The fire-and-flood cycle returns with a vengeance in Los Angeles with fierce rain and mudslides


The fire-and-flood cycle has returned to Southern California, as predicted.

Mudslides closed roads in the Malibu burn zone Thursday as rain pounded the area. Authorities have warned that storms could bring mudslide dangers to areas burned in the massive Woolsey fire.

No injuries or property damage had been reported Thursday, but the slides are a reminder of the dangers that lurk during the rainy season.


Why do landslides happen during a storm?

An intense wildfire can make the surface of the soil repellent to water. So during heavy rain, runoff can create a floodlike flow that picks up rocks and debris, U.S. Geological Survey hydrologist Jason Kean said.

Where the ground has not burned, the soil can become saturated. Pressure builds underground and the soil starts moving, picking up mud and debris as it flows downhill.

Water rushing down a slope with only mud is called a mud flow. If the flow picks up rocks and branches — or sometimes even massive boulders — that’s called a debris flow.

RELATED: Our graphic shows how mudslides form after a fire »

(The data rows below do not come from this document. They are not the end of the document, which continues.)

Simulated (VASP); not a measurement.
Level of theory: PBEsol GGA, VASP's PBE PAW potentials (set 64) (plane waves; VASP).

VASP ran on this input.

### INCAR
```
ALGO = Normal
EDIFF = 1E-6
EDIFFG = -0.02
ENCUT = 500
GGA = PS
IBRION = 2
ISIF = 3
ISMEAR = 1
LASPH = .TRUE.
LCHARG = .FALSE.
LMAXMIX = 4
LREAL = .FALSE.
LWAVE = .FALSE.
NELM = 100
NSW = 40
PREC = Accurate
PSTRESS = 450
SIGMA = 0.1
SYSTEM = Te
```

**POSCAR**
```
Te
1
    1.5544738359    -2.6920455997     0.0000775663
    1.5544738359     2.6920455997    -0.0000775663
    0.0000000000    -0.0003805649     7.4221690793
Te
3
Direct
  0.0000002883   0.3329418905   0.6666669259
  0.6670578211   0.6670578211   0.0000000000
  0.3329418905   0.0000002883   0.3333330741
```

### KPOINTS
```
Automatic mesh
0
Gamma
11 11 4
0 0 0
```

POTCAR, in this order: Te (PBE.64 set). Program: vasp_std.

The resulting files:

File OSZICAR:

Animated infographic shows how debris flows and deep-seated landslides happen

Mud and debris flows are types of shallow landslides, generally defined as less than 15 feet deep.


Another type of shallow landslide involves a saturated hillside that collapses but does not move very far, such as one that buries a roadway with dirt and rocks from a neighboring slope. They can happen up to an hour after a burst of intense rain.

What’s the easiest type of landslide to predict?

Landslides can be expected when heavy rain hits recently burned areas where roots of trees and vegetation are no longer there to keep the soil in place.

Sometimes, authorities have accurately predicted when debris flows will occur based on forecast rainfall rates, and have called for evacuations of homes before the rivers of mud and debris begin flowing.

Are all debris flows predictable?

No. In 2010, the winter after the Station fire charred 160,000 acres in Los Angeles County, a debris flow — which one resident described as like “Niagara Falls” — surged through La Cañada Flintridge’s northernmost neighborhood after ta 10-ton boulder clogged a critical basin, plugging up the drain like a giant stopper. More than 40 homes were damaged.

It came as a surprise because the storm was forecast to be fast moving with moderate rainfall, so no evacuations were ordered. But it unexpectedly stalled and dumped rain at an abnormal rate.

How much rainfall is needed to trigger mud or debris flows?

In Southern California’s unburned areas, 10 inches of rainfall during the winter is needed to nearly saturate the ground. After that point, a burst of rain of just one-quarter of an inch an hour can trigger widespread shallow landslides, including debris flows, Kean said.


As of Wednesday at 4 p.m., downtown Los Angeles had received 2.19 inches of rain since July 1, the traditional start of the rainy year. That’s 97% of the average at this point of the season. Camarillo had received 1.57 inches of rain, 67% of average; and Santa Barbara 3.18 inches, or 103% of average for this time of year.

In Northern California, Sacramento airport has received 2.95 inches of rain, 77% of the average; Redding, 7.22 inches, or 86% of the average; and San Francisco, 4.3 inches, or 83% of the average. Precipitation in the northern Sierra Nevada, calculated over eight weather stations in the region and a key index, was 68% of average.

In the burned areas, though, mud and debris flows can be triggered by just a single intense storm, even if the ground is not saturated.

What’s the least predictable type of landslide?

The kind that can strike on a dry day.

In areas where the bedrock is very deep, rainwater can seep deep underground during multiple rainstorms. During a series of repeated heavy storms, water eventually can start to accumulate and build up pressure, Kean said.

The pressure can destabilize an entire chunk of land, causing it to collapse. The landslide can happen slowly and show warning signs, like cracking or subtle ground movements, giving people time to escape. But it also can strike rapidly with no warning, even on a rainless day months after the end of the rainy season.

This so-called deep-seated landslide involves slides greater than 15 feet deep. These types of slides often strike in areas with a history of such events. The USGS has warned that such landslides can occur many months after a very wet winter.